Sitting under the RML is one or more transport systems - these are
known as Out-Of-Band (OOB) components and reside in the oob framework.
Because the OpenRTE messaging system must work in a heterogeneous
environment, multiple OOB components can be selected and active at one
time. The RML is responsible for picking the correct OOB to use to
communicate to a specific process in the most efficient manner possible.

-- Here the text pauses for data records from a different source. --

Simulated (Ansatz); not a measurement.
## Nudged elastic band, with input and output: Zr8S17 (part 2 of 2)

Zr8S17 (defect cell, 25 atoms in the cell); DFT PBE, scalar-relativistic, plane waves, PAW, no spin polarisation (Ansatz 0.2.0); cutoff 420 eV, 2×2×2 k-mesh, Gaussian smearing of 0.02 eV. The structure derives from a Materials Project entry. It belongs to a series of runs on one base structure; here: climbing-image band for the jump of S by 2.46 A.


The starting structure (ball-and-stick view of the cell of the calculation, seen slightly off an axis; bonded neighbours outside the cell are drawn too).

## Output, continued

Message destinations are specified in terms of OpenRTE process names -
*not* IP addresses. Thus, a message is sent to a particular OpenRTE
process name - it is the shared responsibility of the RML and its
underlying OOB components to translate that into a network address. The
exact role of the RML versus the OOB in that translation process has
not yet been determined.
Communication contact information for each process is provided to a
process during startup in the form of URI's that contain the OpenRTE
process name, IP address, and socket. A process is first given the URI
for the head node process (HNP) of that cell. This is done so that the
process can obtain subsequent information from the registry such as
contact info for all other processes in the job, MPI-layer contact
information, etc. The URI for each process clearly indicates whether
IPv6 or IPv4 is to be used for contacting that process name. The system
allows for multiple URI's to be provided for the same process name -
selection of which one to use for a given message is done by the RML
based on (a) interface availability (e.g., if only IPv4 is available,
then that is the one used) and (b) network congestion. Hence, there is
no ambiguity over which transport to use.
In the case of IPv6 versus IPv4, the expectation was that there would
be two OOB components, one each for these two protocols. The OOB
components are selected based on local support - i.e., if the local
system supports IPv6, then that component would be selected and
available. Likewise, if the local system can support IPv4, that
component would be selected too.
I hope that helps clarify OpenRTE's operation. I truly believe that
including IPv6 and IPv4 components in the OOB will be fairly simple to
accomplish. Yes, there may be some duplicate code - if there is enough
duplication, we can move the duplicate code into the OOB's base and let
the two components share it. Otherwise, a little duplication isn't that
big a deal.
I'd be happy to answer further questions. I believe you will find that
the Open MPI transport layer operates in a very similar manner, though
I leave that to Tim and Galen to clarify.
Ralph
|
|
|